If there’s something most marketing experts agree on today, it’s that you need an e-mail list to keep your website visitors and potential clients engaged. So you went and created an e-mail newsletter because everyone said you should do it – but then life happened, and you haven’t e-mailed the people on your list in a very long time.

In the online marketing lingo: your e-mail list got cold.

A cold e-mail list means your contacts don’t remember who you are, why they’ve signed up in the first place, and what are the benefits of them staying subscribed to your list. If you send a sales letter to a an e-mail list you haven’t kept in touch with for months, some of these things may happen:

While your message was technically not spam because you abide by all the laws and regulations, it may not seem so to the subscriber. People sign up to different newsletters every day, and after a couple of months they don’t even remember doing so. It’s not even their fault – they didn’t receive a single reminder for months, maybe even years.
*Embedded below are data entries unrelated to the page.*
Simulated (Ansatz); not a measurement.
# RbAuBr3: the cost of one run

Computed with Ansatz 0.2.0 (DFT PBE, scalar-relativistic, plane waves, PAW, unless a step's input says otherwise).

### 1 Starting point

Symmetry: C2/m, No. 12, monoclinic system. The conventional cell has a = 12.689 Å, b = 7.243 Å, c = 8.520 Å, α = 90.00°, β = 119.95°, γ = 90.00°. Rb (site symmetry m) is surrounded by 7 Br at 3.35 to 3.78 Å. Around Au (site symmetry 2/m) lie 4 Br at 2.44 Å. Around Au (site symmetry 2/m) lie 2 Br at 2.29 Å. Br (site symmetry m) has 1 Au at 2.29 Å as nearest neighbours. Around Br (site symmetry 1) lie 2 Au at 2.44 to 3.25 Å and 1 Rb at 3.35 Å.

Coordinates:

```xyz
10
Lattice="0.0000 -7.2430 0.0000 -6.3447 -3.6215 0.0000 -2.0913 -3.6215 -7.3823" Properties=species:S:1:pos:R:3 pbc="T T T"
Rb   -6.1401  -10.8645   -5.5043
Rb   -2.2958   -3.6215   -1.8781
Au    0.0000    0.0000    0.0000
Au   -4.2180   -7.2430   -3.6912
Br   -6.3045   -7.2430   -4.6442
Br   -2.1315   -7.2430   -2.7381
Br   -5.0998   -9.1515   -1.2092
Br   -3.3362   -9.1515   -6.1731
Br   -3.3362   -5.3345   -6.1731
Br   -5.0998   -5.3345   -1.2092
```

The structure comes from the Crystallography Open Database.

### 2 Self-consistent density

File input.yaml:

If this has happened to your list, there’s no judgement: I did the very same thing with not one, but two of my email lists. I haven’t sent a single e-mail to my subscribers in over a year, and naturally, some of them forgot about who I was and why I was writing to them out of the blue.

The first time I sent a newsletter to a cold list, it was disappointing getting barely any opens and clicks. The next time, I devised a strategy that kept my newsletter engagement high, and bought the goodwill of my subscribers.

I’ll explain exactly how to do it in a bit, but before that, let’s take a look at how you might prevent this from happening in the future.

Prevention tip #1: Put a newsletter on your calendar

Make a habit of sending a monthly or weekly newsletter. Don’t write only when you “feel like you have something to say”, because it’s unlikely you will. If you commit to a schedule and your monthly newsletter send date is approaching, you’ll miraculously find things to say in your e-mail. Deadlines are magical.

Set a schedule that’s doable for you. Some may say that a weekly schedule is better than monthly, but the only “best practice” is the one that keeps you in the practice. If you keep struggling to make a weekly commitment with your newsletter, go for bi-weekly or monthly.

Prevention tip #2: Create an automated e-mail sequence

There is no exact value after how many months will your list grow cold, but new subscribers will forget about you much faster than people who have heard from you multiple times. If a subscriber read a few of your e-mails and grew to like you, they will forgive you if you disappear for a while more readily than people who are taking a chance on you and don’t know what your newsletter is normally like.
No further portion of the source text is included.